The Weekend Blend 4/15 – 4/17

4/15 – 4/17 New movies come out each weekend; come here to find out which fluffy bearded future Flash is starring in something less interesting than NASCAR. It’s a bad time to go to the theater. Keep reading to find out how you should spend your movie going weekend:

Misc. Limited Releases

(Opening on fewer than 500 screens.)

You know it’s a dismal release week when one of your choices is a documentary about a guy who gets paid for being tall. Yes, The Year of Yao opens in theaters this weekend, and will no doubt make money hand over fist in Houston. Shouldn’t this be sold on late-night television as a discount video, possibly accompanied by a telephone shaped as a basketball? How did it end up in theaters? It’s not facing particularly stiff Limited Release competition either. It’s All Gone Pete Tong might get some attention with its wacky name, since they’ve only got it playing in a single theater, seats should be easily filled. Palindromes seems to be doing a nice job of disgusting film critics, and the premise is confusing and convoluted to say the least. House of D sounds like it might be a Tenacious D documentary, but should you live near one of the two theaters it’s playing in and attend it, you’re likely to be severely disappointed.

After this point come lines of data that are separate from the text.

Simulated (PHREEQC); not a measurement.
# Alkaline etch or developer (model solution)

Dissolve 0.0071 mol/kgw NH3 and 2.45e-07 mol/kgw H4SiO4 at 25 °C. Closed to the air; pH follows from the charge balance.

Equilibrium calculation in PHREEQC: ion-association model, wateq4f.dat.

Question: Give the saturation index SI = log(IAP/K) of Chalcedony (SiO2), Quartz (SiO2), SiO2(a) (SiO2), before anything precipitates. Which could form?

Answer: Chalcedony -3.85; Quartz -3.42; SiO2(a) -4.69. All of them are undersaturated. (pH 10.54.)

The closest thing in the arthouse world that might remotely be considered as an item of interest is the family comedy Down and Derby, noteworthy only because it’s not often family movies hit theaters in limited engagements. They’re tossing off that all or nothing philosophy and opening the movie in a meager 58 theaters. In it, you won’t find talking Zebras or SUV destroying comedy starring Ice Cube. Instead, it plays host to a list of long absent names like Pat Morita and Lauren Holley in a cul-de-sac comedy about overzealous neighborhood dads. They’re going for social satire… I think.

The Amityville Horror

(Opens on 3323 screens.)

I’ve always said that if you’re going to remake a movie, remake something bad. Good movies don’t need redone, they’ve already been done right. But there are plenty of good premises out there that for whatever reason just didn’t work, but might if someone else took another stab at them. Whether the original Amityville Horror qualifies as a good premise I leave up to your decision, but what is certain is that the original wasn’t particularly good. Remaking it can’t hurt, especially if you get Ryan Reynolds and showcase him in a ridiculously fluffy Brolin beard. I like Ryan Reynolds, but there’s nothing I hate worse than lousy horror movies, which on the surface this resembles. In any other weekend I’d avoid this thing like the plague, but apparently it’s such a cinematic juggernaut that it scared other more worthy wide-opening movies right off the weekend. Or it’s such a lousy release date that no one else wanted to bother. Take your pick. Unless you live near the artsy-fartsy (and probably also gay) part of a major metropolitan town, this is the only new movie available to you. I hear this is a big NASCAR weekend. Purchase some Goodwill overalls, brutally reduce your intelligence, and give that a spin.